April 2nd, 2025 | Tags:
Rescuers clean debris from damaged buildings in the aftermath of Friday’s earthquake in Naypyitaw, Myanmar, Wednesday, April 2, 2025. Photo: Associated Press
ASSOCIATED PRESS

BANGKOK, Thailand- Rescuers pulled two men alive from the ruins of a hotel in Myanmar’s capital early Wednesday, but most teams were finding only bodies five days after a massive earthquake hit, and concerns were growing that continued military attacks on resistance forces could jeopardize relief efforts.

The 7.7 magnitude earthquake hit midday Friday, toppling thousands of buildings, collapsing bridges and buckling roads. The death toll rose to 2,886 Wednesday, with another 4,639 injured, according to state television MRTV. Local reports suggest much higher figures.

The earthquake came in the midst of a civil war in Myanmar, making a dire humanitarian crisis even worse. More than 3 million people had been displaced from their homes and nearly 20 million were in need even before it hit, according to the United Nations.

Two of the major armed resistance forces fighting the military, which seized power in 2021 from the democratically elected government of Aung San Suu Kyi, have announced ceasefires to facilitate the humanitarian response to the earthquake, but the military has not relented in its attacks.

“Once again they are putting regime survival above the interests of people, even at a time of calamity,” said Richard Horsey, senior adviser for Myanmar with the Crisis Group.

In the capital Naypyitaw, a team of Turkish and local rescue workers used an endoscopic camera to locate Naing Lin Tun on a lower floor of the damaged hotel where he worked. They pulled him gingerly through a hole jackhammered through a floor and loaded him on to a gurney nearly 108 hours after he was first trapped.

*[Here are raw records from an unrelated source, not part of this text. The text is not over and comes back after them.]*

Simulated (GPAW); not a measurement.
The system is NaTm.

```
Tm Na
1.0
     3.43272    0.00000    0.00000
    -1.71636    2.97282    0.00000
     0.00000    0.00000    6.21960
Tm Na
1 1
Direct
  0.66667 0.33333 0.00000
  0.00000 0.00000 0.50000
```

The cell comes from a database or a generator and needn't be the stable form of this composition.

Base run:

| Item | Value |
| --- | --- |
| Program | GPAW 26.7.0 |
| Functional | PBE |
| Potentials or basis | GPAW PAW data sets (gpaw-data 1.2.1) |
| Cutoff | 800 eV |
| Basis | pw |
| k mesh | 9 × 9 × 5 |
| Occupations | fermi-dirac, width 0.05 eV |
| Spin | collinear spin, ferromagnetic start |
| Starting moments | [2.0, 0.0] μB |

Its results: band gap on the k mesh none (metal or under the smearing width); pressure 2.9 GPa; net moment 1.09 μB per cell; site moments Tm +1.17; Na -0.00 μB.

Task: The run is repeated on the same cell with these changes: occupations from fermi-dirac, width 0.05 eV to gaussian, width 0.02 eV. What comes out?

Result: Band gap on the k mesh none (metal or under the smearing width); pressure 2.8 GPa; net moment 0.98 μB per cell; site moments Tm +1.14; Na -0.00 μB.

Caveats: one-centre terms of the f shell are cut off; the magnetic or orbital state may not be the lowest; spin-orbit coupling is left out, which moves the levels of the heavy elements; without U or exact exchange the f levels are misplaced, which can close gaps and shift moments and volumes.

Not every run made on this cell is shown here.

Shirtless and covered in dust, the 26-year-old appeared weak but conscious in a video released by the local fire department, as he was fitted with an IV drip and taken away. State-run MRTV reported later in the day another 26-year-old was saved from the same building, more than 121 hours after the quake struck.

Another man was rescued by a team of Malaysian and local crews from a collapsed home in the Sagaing township, near the epicenter of the earthquake close to Myanmar’s second largest city, Mandalay.

The earthquake also rocked neighboring Thailand, causing the collapse of a high-rise building under construction in Bangkok. One body was removed from the rubble early Wednesday, raising the death total in Bangkok to 22 with 35 injured, primarily at the construction site.

The Three Brotherhood Alliance, one of a powerful group of militias that has taken a large swath of the country from the military, announced a unilateral one-month ceasefire on Tuesday to facilitate the humanitarian response. The shadow opposition National Unity Government founded by lawmakers ousted in 2021 had already called a ceasefire for its forces.

The announcements put pressure on the military government to follow suit, said Morgan Michaels, a Singapore-based analyst with the International Institute of Strategic Studies who runs its Myanmar Conflict Map project.
Even if the military does, it’s too early to say whether a pause in fighting could lead to something longer lasting, he said.

“There will be some, especially in the international community, who will hope that a humanitarian pause could be a building block for a wider de-escalation, but there will also be strong resistance from parts of Myanmar society that reject the idea of further negotiations with the regime,” he told The Associated Press.